It might be thought to be a term of endearment.

Mr. Anthony Beaumont-Dark (Birmingham, Selly Oak)

Does my right hon. Friend the Secretary of State accept that one of the most important outcomes of his action yesterday was the reinforcement of the right of the majority to be heard? Is it not time that the minorities were told—as my right hon. Friend has done on this occasion—that the majority's views must be understood and that their lives should not be continually allowed to be made a misery by these loony people who feel that they have a right to run into the ground the lives of everyone else?

Mr. Heseltine

I do not think that I should adopt the use of the word "loony" as its use appears to be rather sensitive in certain sections of the House. I believe that it is necessary for the parliamentary democratic process to be upheld. That is why we argue in elections, and when we win elections we carry through policies precisely as my hon. Friend suggests.

Mr. Speaker

Order. I say to the hon. Member for Rhondda (Mr. Rogers) that I was not seeking to get a cheap laugh at his expense. I believe that we should seek not to raise the temperature of hon. Members through anything we say in the Chamber. Although I do not think that "loony" is a very unparliamentary word, let us avoid its use this afternoon. Mr. Tam Dalyell. [Interruption.]

Mr. Tam Dalyell (Linlithgow)

In view of the comment I heard made by a Conservative Member, I point out that I hope that matters of sub judice and privilege will be referred to in the proper way after a certain case is concluded. The remark was quite audible.

On what date was the Prime Minister consulted about this operation, or was it her idea?

Mr. Heseltine

I took the original decision in November. We began planning procedures within my Department. I informed my right hon. Friend the Prime Minister of my plans some considerable time after that, when I believed that the plans could be fully implemented.

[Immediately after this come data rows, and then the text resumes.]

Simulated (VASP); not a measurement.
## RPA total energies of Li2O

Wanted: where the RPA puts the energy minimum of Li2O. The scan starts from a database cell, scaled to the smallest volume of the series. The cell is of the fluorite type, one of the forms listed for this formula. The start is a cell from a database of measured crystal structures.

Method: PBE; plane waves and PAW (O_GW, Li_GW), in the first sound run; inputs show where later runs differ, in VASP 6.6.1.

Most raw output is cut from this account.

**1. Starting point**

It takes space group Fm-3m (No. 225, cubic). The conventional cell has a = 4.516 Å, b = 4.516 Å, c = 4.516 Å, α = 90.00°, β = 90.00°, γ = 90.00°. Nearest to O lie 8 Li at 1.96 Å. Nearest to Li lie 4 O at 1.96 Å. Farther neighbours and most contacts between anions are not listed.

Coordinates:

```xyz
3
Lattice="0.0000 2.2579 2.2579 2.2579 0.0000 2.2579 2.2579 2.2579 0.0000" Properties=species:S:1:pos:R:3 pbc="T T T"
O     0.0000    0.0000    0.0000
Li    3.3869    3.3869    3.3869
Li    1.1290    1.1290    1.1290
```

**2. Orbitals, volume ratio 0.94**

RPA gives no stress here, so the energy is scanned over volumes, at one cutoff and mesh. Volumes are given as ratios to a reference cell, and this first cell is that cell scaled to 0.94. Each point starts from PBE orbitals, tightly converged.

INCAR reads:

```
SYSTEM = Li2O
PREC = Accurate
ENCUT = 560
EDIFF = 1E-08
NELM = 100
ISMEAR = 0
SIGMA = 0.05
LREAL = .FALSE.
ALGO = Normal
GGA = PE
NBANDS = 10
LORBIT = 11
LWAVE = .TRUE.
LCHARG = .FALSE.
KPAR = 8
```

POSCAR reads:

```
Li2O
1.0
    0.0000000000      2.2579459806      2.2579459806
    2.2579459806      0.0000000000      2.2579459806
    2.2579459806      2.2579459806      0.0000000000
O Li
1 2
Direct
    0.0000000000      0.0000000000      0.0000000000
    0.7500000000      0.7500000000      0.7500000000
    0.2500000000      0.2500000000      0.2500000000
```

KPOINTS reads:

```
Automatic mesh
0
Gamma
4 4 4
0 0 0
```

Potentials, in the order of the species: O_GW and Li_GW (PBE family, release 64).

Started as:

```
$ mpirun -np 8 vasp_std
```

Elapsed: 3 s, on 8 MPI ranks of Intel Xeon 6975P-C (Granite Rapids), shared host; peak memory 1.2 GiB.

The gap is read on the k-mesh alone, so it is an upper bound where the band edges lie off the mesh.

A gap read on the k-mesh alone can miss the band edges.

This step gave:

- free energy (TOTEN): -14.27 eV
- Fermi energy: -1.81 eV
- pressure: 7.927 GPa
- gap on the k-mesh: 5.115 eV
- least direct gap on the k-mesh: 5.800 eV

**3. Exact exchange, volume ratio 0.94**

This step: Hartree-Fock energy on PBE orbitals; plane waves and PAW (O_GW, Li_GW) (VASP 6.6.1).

Mr. Patrick Nicholls (Teignbridge)

Does my right hon. Friend agree that the moves at Molesworth last night were moves not against peaceful demonstrators but against those people who, when they decide to demonstrate, reserve unto themselves the right to break the law, be it civil or criminal? Does my right hon. Friend agree that it is immensely sad to note that not one single voice will be raised this afternoon from within a party which still has some pretensions to office to praise the fact that the rule of law has been upheld?

Mr. Heseltine

My hon. Friend has come to the centre of one of the most depressing features of this Opposition. There was a time when there was a consensus about the maintenance of law and order, but the Labour party seems to be incapable of ever standing up for the rights of the majority or, in fact, for the maintenance of law and order.

Mr. Roland Boyes (Houghton and Washington)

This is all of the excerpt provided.